They howled and screeched, shaking their fists in a primal excitement, hungry for Gypsy blood.
Above the noise, I could hear the girls, screaming ‘Kill him, Mikey, kill him.’
As the only Gypsy boy in school, I knew I was sworn to fight for the girls, and for the honour of our culture, no matter what. Scott was much bigger than me. My heart was pounding and my mouth felt dry. But one thought, above all others, stood out in my mind: if I lose, my father will surely find out about it. And a bashing from this boy would be nothing to what I would get from him.
Suddenly I saw red. I imagined I was back in the ring with Paddy, the crowd shouting and cheering around us. At that moment Scott’s first two punches landed on me. Winded, I doubled over. He stood back, taunting and jeering and running around the circle doing high fives. A tear slid down my cheek.
The crowd started to chant. ‘Gypos go home, Gypos go home!’
Scott turned back to finish me off. I looked round and saw Frankie, Olive and Twizzel being pinned down by some of the bigger boys, as several other boys held a raging Jamie-Leigh while Jenny Hardy threw punches at her face.
I turned back to Scott, who was laughing. He raised his fists, and so did I. We circled one another, before he kissed his fist and went in for a punch. The chorus swelled as he turned back to finish me off.
‘You stinking … Gypsy … bastards; coming here and ruining our school. You make me sick.’ He hit me square in the stomach. Bent towards me he gave me a perfect opportunity. I grabbed his mane of hair and locked my fists there.
The crowd started to groan, as Scott screamed and fell to his knees, shouting and trying to grab my arms. He dug his nails into my fingers, but I wasn’t letting go.

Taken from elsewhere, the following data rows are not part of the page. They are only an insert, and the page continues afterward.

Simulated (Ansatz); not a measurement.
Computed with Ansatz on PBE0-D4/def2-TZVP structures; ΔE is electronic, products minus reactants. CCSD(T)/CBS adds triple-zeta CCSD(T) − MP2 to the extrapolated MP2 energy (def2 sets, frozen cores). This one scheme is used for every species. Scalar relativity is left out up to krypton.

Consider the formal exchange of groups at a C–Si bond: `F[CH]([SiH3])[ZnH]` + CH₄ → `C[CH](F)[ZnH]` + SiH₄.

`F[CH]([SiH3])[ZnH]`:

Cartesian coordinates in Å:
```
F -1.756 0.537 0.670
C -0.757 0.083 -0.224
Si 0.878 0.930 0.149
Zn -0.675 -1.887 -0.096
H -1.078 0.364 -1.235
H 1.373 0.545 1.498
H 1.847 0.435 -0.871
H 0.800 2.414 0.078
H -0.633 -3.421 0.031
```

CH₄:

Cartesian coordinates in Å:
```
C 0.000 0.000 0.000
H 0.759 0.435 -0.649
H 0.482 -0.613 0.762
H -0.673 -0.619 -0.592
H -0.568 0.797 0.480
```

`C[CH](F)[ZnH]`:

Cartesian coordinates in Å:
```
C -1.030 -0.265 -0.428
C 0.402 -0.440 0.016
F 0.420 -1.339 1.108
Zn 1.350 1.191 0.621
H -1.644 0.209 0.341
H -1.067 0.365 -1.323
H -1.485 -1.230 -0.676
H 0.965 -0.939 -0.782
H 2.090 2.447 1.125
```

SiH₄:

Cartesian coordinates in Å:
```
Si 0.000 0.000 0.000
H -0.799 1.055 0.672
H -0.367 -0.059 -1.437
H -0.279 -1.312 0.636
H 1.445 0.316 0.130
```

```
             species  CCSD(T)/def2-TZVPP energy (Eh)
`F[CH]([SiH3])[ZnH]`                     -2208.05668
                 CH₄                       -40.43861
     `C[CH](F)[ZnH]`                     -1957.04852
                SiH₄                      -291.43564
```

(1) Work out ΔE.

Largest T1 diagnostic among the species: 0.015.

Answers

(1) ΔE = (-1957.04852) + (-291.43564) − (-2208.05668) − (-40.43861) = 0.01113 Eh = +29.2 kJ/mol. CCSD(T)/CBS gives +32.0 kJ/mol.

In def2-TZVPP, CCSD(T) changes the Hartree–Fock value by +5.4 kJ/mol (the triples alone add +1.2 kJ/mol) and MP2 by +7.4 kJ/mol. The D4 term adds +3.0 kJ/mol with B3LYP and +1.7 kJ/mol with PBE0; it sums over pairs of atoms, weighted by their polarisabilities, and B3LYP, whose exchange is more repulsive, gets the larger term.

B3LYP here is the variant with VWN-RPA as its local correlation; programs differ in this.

I saw my father’s yellow eyes and felt the sting of his bamboo cane falling on my skin. I thought of Joseph, groaning with pleasure, not caring about the pain and fear he inflicted on me.
With strength I didn’t know I had, I lifted him off the ground and began to swing him round by his hair, faster and faster, in a dizzying circle. He was screaming at the top of his voice and I could feel his scalp was bleeding, but nothing was going to stop me now. Fury surged through me and I swung him until tufts of his hair came out in my hands and he flew backwards into the horrified crowd.
As they parted and then ran for cover, Jenny Hardy ran towards me, her face contorted with rage. I drew back my fist and launched it into her chest, sending her hurtling to the floor. As she landed, Jamie-Leigh, Frankie and the other two girls pounced, tearing wildly at her face, hair, clothes and body like a pack of furious she-wolves.
Scott was sitting on the ground, sobbing, a clump of his hair in his hand. ‘Look what you’ve done to me,’ he shouted.
I walked away. I was trembling with the effort of what I’d done. But I felt exhilarated. Then the dinner ladies pounced, and we were all sent to the headmaster’s office.
Judging by its compact size, Mr Wadsworth’s office had not catered for so many misbehaving children at once. Of course we Gypsies had been there before. In fact we knew his office as well as we knew our classrooms; we appeared there most days for some misdemeanour or other.
Sitting in the corner was Dotty Quinlan, a girl rumoured to have been struck by lightning, and always in trouble because of her fondness for painting with faeces. She was sitting in her usual seat, knees tightly together and dressed in a Dorothy pinafore, with enormous spectacles and a haircut like a thatched cottage. She never spoke to us; she just buried her head beneath the neck of her dress like an old tortoise.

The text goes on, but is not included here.